The “Minions” are transition pieces, and they’re huge
The stubby yellow cylinders everyone’s photographing are “transition pieces,” or TPs in offshore-wind shorthand. They’re the connector between the monopile (the giant tube hammered into the seabed) and the turbine tower above. Inch Cape’s developer says each transition piece is around 28 metres tall, roughly the height of an eight-storey building, has an outer diameter of 8.3 metres, and weighs approximately 600 tonnes. They’re not 1,500 tonnes, by the way. That figure has been doing the rounds in social posts, but the developer’s own spec sheet puts them at roughly 600 tonnes each.
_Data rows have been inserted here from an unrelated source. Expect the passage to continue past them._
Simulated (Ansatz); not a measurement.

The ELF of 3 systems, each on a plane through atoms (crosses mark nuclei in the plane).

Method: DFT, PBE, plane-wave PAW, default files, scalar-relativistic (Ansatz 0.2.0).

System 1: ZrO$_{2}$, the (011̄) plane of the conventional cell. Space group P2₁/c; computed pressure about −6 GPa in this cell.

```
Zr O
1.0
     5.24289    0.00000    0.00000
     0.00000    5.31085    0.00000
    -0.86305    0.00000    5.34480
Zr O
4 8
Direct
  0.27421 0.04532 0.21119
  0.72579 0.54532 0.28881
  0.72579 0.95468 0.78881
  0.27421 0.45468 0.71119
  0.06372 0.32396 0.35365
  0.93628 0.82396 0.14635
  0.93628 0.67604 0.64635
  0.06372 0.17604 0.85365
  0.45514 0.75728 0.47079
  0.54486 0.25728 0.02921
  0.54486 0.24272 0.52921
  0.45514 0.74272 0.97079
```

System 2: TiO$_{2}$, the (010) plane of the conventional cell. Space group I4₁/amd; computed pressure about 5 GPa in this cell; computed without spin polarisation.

There are 54 transition pieces in total, each individually designed and engineered by renewables engineering consultancy SLPE for its corresponding monopile foundation. Inside each TP there’s a stack of four working platforms: an air-tight platform at the base, a cable hang-off platform that supports the inter-array cables, an entrance platform with elevator access to the turbine and nacelle, and a bolting platform for the crew when they join the transition piece and turbine tower together. So it isn’t just a glorified collar. It’s the access lobby, the cable junction box and the structural splice rolled into one.
The yellow itself is industry standard. The Herald says Inch Cape uses traffic yellow RAL 1023 for visibility, and the developer adds that the TPs come with sacrificial anodes for cathodic protection, to stop the structural steel corroding in harsh marine conditions. That’s the bit that quietly corrodes instead of the load-bearing steel, like a zinc speed bag for North Sea saltwater.
The monopiles are some of the biggest ever built
Underneath each TP sits a monopile, and these are the parts that genuinely earn the “XXL” tag the industry has slapped on them. Inch Cape Project Director John Hill says these are amongst the largest ever monopiles installed for an offshore wind farm: diameters of 11.5 m, up to 102 m in length, and a weight of around 2,300 tonnes. For scale, that’s a steel tube longer than a football pitch standing on end and heavier than five fully loaded Boeing 747s.
All 54 of them are already in the seabed. Inch Cape confirmed in early June that the last of the project’s 54 giant monopiles was in place, with Jan De Nul’s heavy-lift vessel Les Alizés transiting to and from the purpose-built berth at the Port of Leith collecting five monopiles per voyage. The first one went in on 27 December 2025. The last went in roughly six months later. That’s a brutal pace for components this big.
Those hammered-in steel tubes don’t stay lifeless for long, either. In the same North Sea, scientists have filmed seals hunting along the rows of wind-farm foundations, drawn in by the reef of mussels and fish that colonizes the bare steel within a season or two.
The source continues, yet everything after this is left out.